Xinjiang anti-terrorism cop to lead Hong Kong garrison

A general who led China’s anti-terrorism special forces in Xinjiang has been promoted to head up the People’s Liberation Army (PLA) in Hong Kong, state media has reported.

The appointment comes as Beijing is remoulding the international business hub in its own image and run the city according to its laws after destabilising protests in 2019.

Under the city’s mini-constitution, Hong Kong has its own police force but China has maintained military barracks there since the city’s 1997 handover when colonial Britain’s forces left.

A new national security law has also empowered the mainland’s security agents to operate openly in the city.

China’s official Xinhua news agency announced on January 9 that major general Peng Jingtang, deputy chief of staff of the People’s Armed Police, has been appointed the Hong Kong garrison’s commander by Chinese President Xi Jinping.

Among the few details released on state media about Peng’s career is his former post as the chief of staff of the Armed Police Corps in Xinjiang, part of China’s paramilitary police force.

Three years ago Reference News – a branch of Xinhua – reported that a new special force called Mountain Eagle Commando had been formed in Xinjiang “for the anti-terrorism needs in the region and across China”.

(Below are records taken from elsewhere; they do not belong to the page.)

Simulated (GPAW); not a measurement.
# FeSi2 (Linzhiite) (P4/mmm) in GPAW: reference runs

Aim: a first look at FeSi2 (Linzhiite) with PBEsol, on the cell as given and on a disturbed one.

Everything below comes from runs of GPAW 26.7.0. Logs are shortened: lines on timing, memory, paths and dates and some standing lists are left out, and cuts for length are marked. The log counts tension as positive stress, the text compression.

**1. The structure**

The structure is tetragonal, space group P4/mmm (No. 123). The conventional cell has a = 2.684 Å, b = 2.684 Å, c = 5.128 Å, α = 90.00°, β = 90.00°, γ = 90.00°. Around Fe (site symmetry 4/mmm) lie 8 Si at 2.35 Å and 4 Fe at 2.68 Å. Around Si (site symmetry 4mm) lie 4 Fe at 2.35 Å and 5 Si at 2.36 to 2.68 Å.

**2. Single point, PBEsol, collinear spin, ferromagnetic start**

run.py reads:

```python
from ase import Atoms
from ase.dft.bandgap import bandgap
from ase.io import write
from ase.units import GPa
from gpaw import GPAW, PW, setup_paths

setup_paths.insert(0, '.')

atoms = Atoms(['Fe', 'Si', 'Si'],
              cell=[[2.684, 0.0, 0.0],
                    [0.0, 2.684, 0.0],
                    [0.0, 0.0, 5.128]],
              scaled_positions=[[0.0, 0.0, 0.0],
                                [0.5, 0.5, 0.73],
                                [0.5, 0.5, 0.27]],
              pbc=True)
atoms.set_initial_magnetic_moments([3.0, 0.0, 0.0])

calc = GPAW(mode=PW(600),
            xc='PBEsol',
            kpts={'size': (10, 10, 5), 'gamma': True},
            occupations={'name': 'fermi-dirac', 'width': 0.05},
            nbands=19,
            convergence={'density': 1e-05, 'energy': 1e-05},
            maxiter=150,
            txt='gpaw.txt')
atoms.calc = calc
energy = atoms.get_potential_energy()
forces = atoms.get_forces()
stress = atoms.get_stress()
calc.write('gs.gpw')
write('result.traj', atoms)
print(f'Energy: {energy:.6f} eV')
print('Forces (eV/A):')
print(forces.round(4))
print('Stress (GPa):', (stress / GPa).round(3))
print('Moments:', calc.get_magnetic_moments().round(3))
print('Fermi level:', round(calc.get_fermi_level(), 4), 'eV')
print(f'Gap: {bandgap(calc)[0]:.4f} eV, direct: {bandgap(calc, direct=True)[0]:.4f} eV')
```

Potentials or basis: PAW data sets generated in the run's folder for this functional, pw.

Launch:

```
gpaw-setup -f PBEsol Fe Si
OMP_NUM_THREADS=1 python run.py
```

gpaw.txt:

Peng was quoted in the report as being the force’s leader.

“Every single bullet of ours is aiming at the battlefield,” he was quoted as saying, alongside revealing that the ammunition spent by Mountain Eagle in training sessions over a single year was three times what other units use.

China has blanketed western Xinjiang in a security crackdown in recent years after ethnic riots in the capital followed by attacks by Uighur militants.

Dense deployment of paramilitary forces and massive surveillance systems were installed to stamp out what the ruling Communist Party described as widespread Islamic extremism and separatism in the region.

Campaigners say at least one million Uighurs and other Turkic-speaking, mostly Muslim minorities, have been detained in Xinjiang camps alongside a deliberate campaign to assimilate the minority group’s religion, language and culture.

Washington has labelled the crackdown a “genocide”.

After initially denying the existence of the Xinjiang camps, China later defended them as vocational training centres aimed at reducing the appeal of Islamic extremism and Beijing denies a genocide is taking place.

Peng is replacing his predecessor Chen Daoxiang, who is reaching the retirement age.

Under Chen’s leadership, Hong Kong’s PLA soldiers have become more visible – during the 2019 protests they cleared debris following a confrontation between demonstrators and police, as well as holding frequent drills simulating crowd control and anti-terrorism operations.

China’s leadership has dismissed the city’s huge democracy rallies, portraying the movement as “local terrorism” and separatism, rhetoric similar to that used for Xinjiang.

Dozens of prominent democracy campaigners are in jail on national security charges.